• Extension of Work Authorization Now Available to H-1B1s and E-3s with Timely-Filed Application to Extend a Stay
  • April 20, 2016
  • Law Firm: Fragomen Del Rey Bernsen Loewy LLP - New York Office
  • Starting today, Chilean and Singaporean H-1B1 and Australian E-3 nonimmigrants who are being sponsored for an extension of their stay will benefit from extended work authorization benefits.

    The extension of work authorization is available through a new regulation that was published on January 15, 2016 and is now in effect.

    The new rule gives eligible H-1B1s and E-3s an additional 240 days of work authorization beyond the expiration date of their Form I-94 arrival record, provided that a timely USCIS petition to extend status has been filed by the employer that sponsored the most recent period of stay. The work authorization extension is also available to those in the CW-1 category for foreign workers in the Commonwealth of the Northern Mariana Islands. This extension has long been available to qualifying H-1Bs and L-1s, among others.  

    Separately, the new rule expands the types of initial evidence that may be submitted in support of a Form I-140 petition for an EB-1 outstanding professor or researcher. Current agency regulations enumerate specific types of evidence that may be considered when determining whether a professor or researcher has established that he or she is recognized internationally as outstanding in his or her academic field. The new rule now permits adjudicators to consider comparable alternative evidence when the enumerated criteria do not readily apply to the professor or researcher’s field of expertise, thus providing the same evidentiary flexibility given to those requesting classification under the EB-1 extraordinary ability subcategory.

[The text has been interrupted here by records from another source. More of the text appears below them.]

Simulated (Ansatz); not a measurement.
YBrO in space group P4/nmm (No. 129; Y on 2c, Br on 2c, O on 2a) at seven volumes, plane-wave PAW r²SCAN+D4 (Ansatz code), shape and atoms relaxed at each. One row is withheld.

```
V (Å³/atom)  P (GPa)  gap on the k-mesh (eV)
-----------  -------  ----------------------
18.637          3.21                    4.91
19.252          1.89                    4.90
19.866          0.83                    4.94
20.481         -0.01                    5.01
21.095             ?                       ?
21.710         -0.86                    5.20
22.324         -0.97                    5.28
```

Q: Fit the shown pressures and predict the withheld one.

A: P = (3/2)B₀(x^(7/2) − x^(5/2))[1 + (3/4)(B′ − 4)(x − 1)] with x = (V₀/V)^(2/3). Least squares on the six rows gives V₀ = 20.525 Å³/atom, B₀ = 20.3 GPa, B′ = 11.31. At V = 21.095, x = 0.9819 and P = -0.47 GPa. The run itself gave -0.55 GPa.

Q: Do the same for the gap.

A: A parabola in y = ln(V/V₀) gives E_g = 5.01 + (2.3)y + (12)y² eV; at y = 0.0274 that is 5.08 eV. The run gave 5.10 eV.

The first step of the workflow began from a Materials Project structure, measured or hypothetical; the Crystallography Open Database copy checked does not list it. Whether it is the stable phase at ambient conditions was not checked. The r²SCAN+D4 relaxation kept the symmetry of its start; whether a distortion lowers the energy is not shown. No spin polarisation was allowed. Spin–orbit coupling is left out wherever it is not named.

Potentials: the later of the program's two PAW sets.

    What This Means for Employers and Foreign Nationals

    The expansion of the 240-day extension of employment authorization to H-1B1, E-3 and CW-1 nonimmigrants will help employers and foreign nationals avoid gaps in employment while extensions of stay are pending, a benefit that has long been provided to H-1B and L-1 workers.  

    The revision of the evidentiary requirements for EB-1 outstanding professors or researchers will help reduce the burden on petitioning employers and foreign beneficiaries by explicitly permitting the consideration of alternative forms of evidence to demonstrate that the beneficiary has attained international recognition.